## Forward and Backward

Algebra involves numbers, unknown numbers and operations between the numbers and unknown numbers. Algebraic expressions and equations are built with a series of operations. Each operation comes in pairs with a "forward" operation and a "backward" operation. The forward operations in algebra are addition and multiplication because they are easier than subtraction and division. The progression of operations both forward and backward in high school math is as follows:

Addition/Subtraction

Multiplication/Division

Powers/Roots

Exponentials/Logarithms

Trig operations/Arc Trig operations

Differentiation/Integration

The first 2 groups are covered in Algebra 1; the third group in Algebra 2; the fourth and fifth groups in Pre-calculus and the last group in Calculus.

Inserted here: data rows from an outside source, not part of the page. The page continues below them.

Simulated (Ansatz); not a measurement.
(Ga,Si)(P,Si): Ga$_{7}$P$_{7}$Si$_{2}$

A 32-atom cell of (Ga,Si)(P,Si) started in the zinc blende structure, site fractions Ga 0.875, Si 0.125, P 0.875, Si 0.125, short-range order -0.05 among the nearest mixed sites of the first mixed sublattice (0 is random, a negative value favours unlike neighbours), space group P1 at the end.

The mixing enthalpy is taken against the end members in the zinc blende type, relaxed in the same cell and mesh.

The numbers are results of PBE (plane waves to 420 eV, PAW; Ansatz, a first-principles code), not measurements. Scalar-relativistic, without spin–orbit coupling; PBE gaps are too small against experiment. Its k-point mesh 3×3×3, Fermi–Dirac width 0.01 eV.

For example the equation 3x + 2 = 14 is a series of operations applied to x. The order of operations requires the first step to be multiply x by 3. The second step is to add 2 to the result which gives 14. To solve for the unknown x we need to reverse the steps
in reverse order, just like reversing our steps: subtract 2 and then divide by 3 is the reverse of multiply by 3 and add 2. Algebraically (with no arithmetic) we get:

3x = 14 - 2, and then

x = (14-2)/3

Think of taking two steps; first with the right foot and then with the left. To reverse that, step backwards with the left foot followed by a backward step with the right foot: the reverse steps in the reverse order.

A more complicated example: if ln (sin x) = 0, then applying reverse operations in reverse order gives x = arcsin (e^0), which of course is arcsin (1) = pi/2.

There you have it, math in a nutshell. Any questions?